Businesses run on data. Remove data from today's business, and you remove a critical part of a complicated operation. Part of data protection is ensuring data is available when it is needed, where it is needed, and in the format it is needed. A backup copy of your financial ledger is useful, but if it takes hours to restore that ledger to a server running your financials applications, then your operations that depend on that data are essentially blocked for that span of time. This article, the third in this series, considers:
Let's begin with business concerns about data availability and some of the risks that underlie those concerns.
It is hard to imagine running your business for very long or very effectively when your IT systems are down. Business continuity is one of the chief drivers behind ensuring data availability. Not all systems or types of data are equally important or time‐sensitive, and these factors should be taken into consideration when assessing your business continuity requirements.

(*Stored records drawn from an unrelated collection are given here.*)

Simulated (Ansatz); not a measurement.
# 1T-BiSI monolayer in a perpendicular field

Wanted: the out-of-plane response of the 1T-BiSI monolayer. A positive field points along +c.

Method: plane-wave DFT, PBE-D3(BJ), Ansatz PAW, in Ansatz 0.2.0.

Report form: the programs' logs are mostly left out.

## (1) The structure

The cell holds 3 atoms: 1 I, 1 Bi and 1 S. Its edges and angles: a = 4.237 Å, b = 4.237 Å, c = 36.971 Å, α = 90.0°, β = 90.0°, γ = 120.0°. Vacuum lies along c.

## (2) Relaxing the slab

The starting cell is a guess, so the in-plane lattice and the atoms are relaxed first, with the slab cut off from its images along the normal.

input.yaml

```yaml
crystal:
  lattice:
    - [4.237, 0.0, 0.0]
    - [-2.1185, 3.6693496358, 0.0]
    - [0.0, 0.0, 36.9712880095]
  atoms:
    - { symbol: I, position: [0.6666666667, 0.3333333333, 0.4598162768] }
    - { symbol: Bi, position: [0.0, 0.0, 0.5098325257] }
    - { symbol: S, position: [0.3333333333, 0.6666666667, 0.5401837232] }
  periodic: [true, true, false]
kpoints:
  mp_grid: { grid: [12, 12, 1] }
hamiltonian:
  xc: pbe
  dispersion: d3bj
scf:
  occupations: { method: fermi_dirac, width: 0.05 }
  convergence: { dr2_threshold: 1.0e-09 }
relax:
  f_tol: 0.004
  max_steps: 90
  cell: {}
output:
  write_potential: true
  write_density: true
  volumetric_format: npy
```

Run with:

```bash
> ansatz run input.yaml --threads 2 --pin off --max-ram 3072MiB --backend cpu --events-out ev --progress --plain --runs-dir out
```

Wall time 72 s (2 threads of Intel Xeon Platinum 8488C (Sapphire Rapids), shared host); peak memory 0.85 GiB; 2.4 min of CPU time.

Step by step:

Consider, for example, if your department‐level data mart were unavailable for two days. Managers might not have up‐to‐date reports on product sales, sales personnel performance, or other summary reports. The lack of timely reports may be unwelcome but the information will eventually be available when the system is restored. Decisions that might have been made during the outage can be made afterwards with marginal adverse effect on the overall outcome. In use cases such as this, data availability is important in the long run but lack of data for a day or two probably will not have substantial adverse effects.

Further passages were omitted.